Posted on July 21, 2011 by Theodore Garrett
The U.S. Supreme Court will hear a lawsuit challenging the constitutionality of EPA compliance orders under the Clean Water Act. Sackett v. EPA, 2011 WL 675769 (No. 10-162, June 28, 2011). The petition for a writ of certiorari was granted to consider: “(1) whether petitioners may seek pre-enforcement judicial review of the order pursuant and (2) if not, does the unavailability of such review violate petitioners’ rights under the Due Process Clause?” Because of EPA’s broad authority to issue orders under the Clean Water Act and other statutes, the Sackett case will be of broad interest to environmental lawyers.

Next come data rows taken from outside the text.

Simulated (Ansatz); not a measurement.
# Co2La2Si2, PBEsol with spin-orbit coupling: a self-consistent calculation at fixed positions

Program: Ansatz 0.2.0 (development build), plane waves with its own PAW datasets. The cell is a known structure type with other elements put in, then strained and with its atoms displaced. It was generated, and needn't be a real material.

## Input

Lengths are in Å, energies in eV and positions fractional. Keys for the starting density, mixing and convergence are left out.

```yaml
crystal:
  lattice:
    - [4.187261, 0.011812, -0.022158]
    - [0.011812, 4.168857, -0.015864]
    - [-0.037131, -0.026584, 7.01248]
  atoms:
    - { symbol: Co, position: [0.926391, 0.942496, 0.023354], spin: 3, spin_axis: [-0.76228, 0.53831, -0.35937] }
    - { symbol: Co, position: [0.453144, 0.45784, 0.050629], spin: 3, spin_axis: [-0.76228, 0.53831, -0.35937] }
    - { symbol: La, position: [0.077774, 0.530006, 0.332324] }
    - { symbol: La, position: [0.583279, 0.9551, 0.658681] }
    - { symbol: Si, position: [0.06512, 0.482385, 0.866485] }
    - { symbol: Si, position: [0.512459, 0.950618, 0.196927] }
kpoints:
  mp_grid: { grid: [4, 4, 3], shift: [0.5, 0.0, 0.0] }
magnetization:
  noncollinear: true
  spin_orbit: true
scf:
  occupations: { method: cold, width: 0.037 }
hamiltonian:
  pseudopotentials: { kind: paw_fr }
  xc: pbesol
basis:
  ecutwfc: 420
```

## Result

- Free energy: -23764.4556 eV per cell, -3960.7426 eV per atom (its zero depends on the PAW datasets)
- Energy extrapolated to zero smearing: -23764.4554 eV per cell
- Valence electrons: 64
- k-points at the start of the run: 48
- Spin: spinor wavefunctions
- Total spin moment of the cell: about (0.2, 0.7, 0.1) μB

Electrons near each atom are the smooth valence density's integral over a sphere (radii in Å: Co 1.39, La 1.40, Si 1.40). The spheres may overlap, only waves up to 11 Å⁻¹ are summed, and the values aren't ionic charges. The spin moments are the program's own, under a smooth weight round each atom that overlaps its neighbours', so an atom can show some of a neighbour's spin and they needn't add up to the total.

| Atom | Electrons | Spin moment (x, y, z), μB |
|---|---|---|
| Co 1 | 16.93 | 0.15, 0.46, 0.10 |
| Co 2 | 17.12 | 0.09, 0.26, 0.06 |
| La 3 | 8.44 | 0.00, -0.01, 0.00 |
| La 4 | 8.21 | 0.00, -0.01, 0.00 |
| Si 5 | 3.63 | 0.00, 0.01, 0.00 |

The facts are as follows. The Sacketts graded a lot in a residential subdivision in order to build a home. Thereafter, EPA issued an order to the Sacketts claiming that they violated the Clean Water Act by filling a wetland without a permit. The order directed the Sacketts to remove the fill, replace lost vegetation, and monitor the site for three years. The Sacketts did not agree that their property was a wetland and asked EPA for a hearing, which EPA allegedly ignored. The Sacketts then filed suit demanding an opportunity to contest the basis for the compliance order, which was dismissed by the district court. The Ninth Circuit affirmed the dismissal on appeal, holding that the Clean Water Act precludes review of pre-enforcement actions, such as compliance orders. The Ninth Circuit rejected the Sackett’s due process argument, noting that the Sacketts can raise their defenses if and when EPA seeks to enforce the compliance order in federal court.
The Sackett’s petition for certiorari argues that the Ninth Circuit’s decision leaves property owners like the Sacketts in an impossible situation: “either go through with the permit process that you believe is completely unnecessary and spend more money than your property is worth to “purchase” your chance at your day in court; or invite an enforcement action by EPA that may give you your day in court but only at the price of ruinous civil penalties and, depending on EPA’s ire, criminal sanctions for underlying violations of the CWA.”
The Sackett case raises significant issues applicable to the Clean Water Act that may have implications for other environmental statutes such as the Clean Air Act under which EPA may issue enforcement orders and that do not expressly bar pre-enforcement review.
General Electric unsuccessfully challenged EPA’s use of enforcement orders issued under CERCLA. Although the Supreme Court declined to review the GE case, CERCLA practitioners will be interested to see if the Court’s opinion has implications for EPA Superfund orders. Stay tuned.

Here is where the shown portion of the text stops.